PhD research
ada güvenir
As my first year in this journey comes to an end, I feel a mix of emotions.
Everything I am interested in and currently exploring all feel connected to each other although sometimes it's difficult to put into words. All I know is that it feels right and I am going somewhere. But this coming year, I don’t want to work the same way anymore. The freedom that felt like a miraculous gift from the universe gave its place to an anxiety inducing, full of self doubting, imposter syndrome. I want to structure my research, work out a plan, and try to stick to it. Perhaps, find some classes I can attend, write monthly essays, give workshops and more.Starting with a workshop in Barcelona in February, to setting up my space within Werkhuis and planning my first events, I am expecting to feel more grounded and in touch.
Besides, I enjoy following conferences and attending seminars. I aim to go to 1 or 2 this year, which is also one of my milestones. I realise that especially speaking at a seminar creates a sort of ‘key frame’, an island,a moment of stopping and reflecting,in my research on which I can stand, look back and then go forward.

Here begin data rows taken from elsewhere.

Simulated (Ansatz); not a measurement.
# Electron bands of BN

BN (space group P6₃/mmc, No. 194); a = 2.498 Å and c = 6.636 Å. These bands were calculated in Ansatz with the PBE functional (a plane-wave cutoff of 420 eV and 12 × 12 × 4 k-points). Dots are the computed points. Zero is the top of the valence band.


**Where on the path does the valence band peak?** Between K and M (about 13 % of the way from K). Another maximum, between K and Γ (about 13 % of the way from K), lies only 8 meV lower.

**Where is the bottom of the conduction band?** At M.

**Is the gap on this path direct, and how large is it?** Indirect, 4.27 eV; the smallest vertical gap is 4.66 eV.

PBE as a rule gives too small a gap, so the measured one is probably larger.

I don’t know whether I am at the point of writing and publishing an academic essay at the moment but I am not scared of it in any way.
During my chats with Virgilio, we often talk about ‘humour’ and how that is a strong standpoint in my research and my work but yet I don’t feel like I have nailed down that yet. Maybe I am still searching for that one idea, one question, one sentence that will link everything together.
It makes me wonder..
Is it possible to find that?
Or is this just how doing an artistic research PhD is?